Unfortunately, the lawyer for the accomplice declined to comment, and I couldn't reach the robbery victim, who no longer works at the discount store.
A single call to the Hagerstown Police Department secured a copy of the 15-page report from December 2008 that in excruciating detail outlines a stunning robbery plot hatched by a 16-year-old girl who, along with friends, conspired to rob her father at gunpoint.
The girl distracted her dad, the assistant store manger, as one of her friends climbed into the back of her father's Jeep Wrangler and waited for him to come out.
When James Michael Russell got into his car with a bag of money, "the suspect sat up and pointed a revolver at him with his right hand and said, 'Gimmie the money or I'll kill you,' " police said.
The gunman grabbed the bag and ran to a getaway car occupied by the girl and another friend. Police arrested them and a fourth person a few days later.
Court documents identify the man holding the six-shot .38 Special, with a broken trigger and no bullets, as Bailey's client, Justin Lee Clark, who was then 18 years old and living in Boonsboro. He and the other main accomplice, Dustin Eugene Boward, also 18, of Hagerstown, were each charged with armed robbery, robbery, assault and using a handgun in the commission of a felony. The girl was handed over to juvenile authorities, and the fourth person was charged with conspiracy.
In his e-mail, Bailey said the two primary suspects (identified by police as Clark and Boward) wanted to plead guilty but that each gave a different account of where they had hidden the gun. The prosecutor promised leniency to the one who gave up the weapon.
Bailey's client said the gun was in the creek but failed a lie-detector test. He said the other man told prosecutors the gun was under a truck at a farm, and he passed the lie-detector test. But the gun wasn't under the truck, and prosecutors declined to search further.
Bailey said he went fishing in the creek July 3.
"I found the pistol and my man got the deal," Bailey said in his e-mail.
Indeed, court records show that on July 30, prosecutors dropped more serious charges dealing with armed robbery and weapons violations, and allowed Clark to plead guilty to a single count of robbery. He was sentenced to 18 months in jail.
So Bailey's client did apparently get a relatively easy sentence for revealing the hidden gun (the true part of the story). But remember that the lawyer also had suggested that his efforts to fish out the gun had helped his client got a better deal than Boward, who had lied about the weapon.
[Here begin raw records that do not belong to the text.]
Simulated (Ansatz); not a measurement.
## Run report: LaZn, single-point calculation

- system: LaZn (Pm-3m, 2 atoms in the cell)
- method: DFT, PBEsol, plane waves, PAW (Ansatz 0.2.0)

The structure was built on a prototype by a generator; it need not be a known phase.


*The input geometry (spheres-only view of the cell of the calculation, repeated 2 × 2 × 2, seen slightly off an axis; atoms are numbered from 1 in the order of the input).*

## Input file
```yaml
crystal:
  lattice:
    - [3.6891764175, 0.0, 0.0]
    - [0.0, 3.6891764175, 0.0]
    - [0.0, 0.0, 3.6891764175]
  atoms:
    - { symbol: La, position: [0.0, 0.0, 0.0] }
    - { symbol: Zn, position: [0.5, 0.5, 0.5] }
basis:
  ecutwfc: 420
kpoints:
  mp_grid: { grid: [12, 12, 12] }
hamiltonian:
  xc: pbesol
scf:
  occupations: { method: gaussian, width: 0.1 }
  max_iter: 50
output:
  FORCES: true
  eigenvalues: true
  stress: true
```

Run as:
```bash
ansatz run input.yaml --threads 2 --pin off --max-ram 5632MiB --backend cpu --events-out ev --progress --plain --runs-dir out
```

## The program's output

The catch is that court records show that prosecutors dropped the most serious gun and armed robbery charges against Boward as well, and that he pleaded guilty to conspiracy to commit armed robbery, a lesser charge than that to which Clark agreed.
And when did Boward, who is awaiting sentencing, cop his plea?
On June 30, three days before Bailey found the gun in the creek.
I'd love an explanation, but Bailey isn't seeking publicity anymore and hasn't returned my phone calls. The outcome seems to undercut at least one central point of the fish tale, a tale that now seems, if not fishy, at least a bit murky.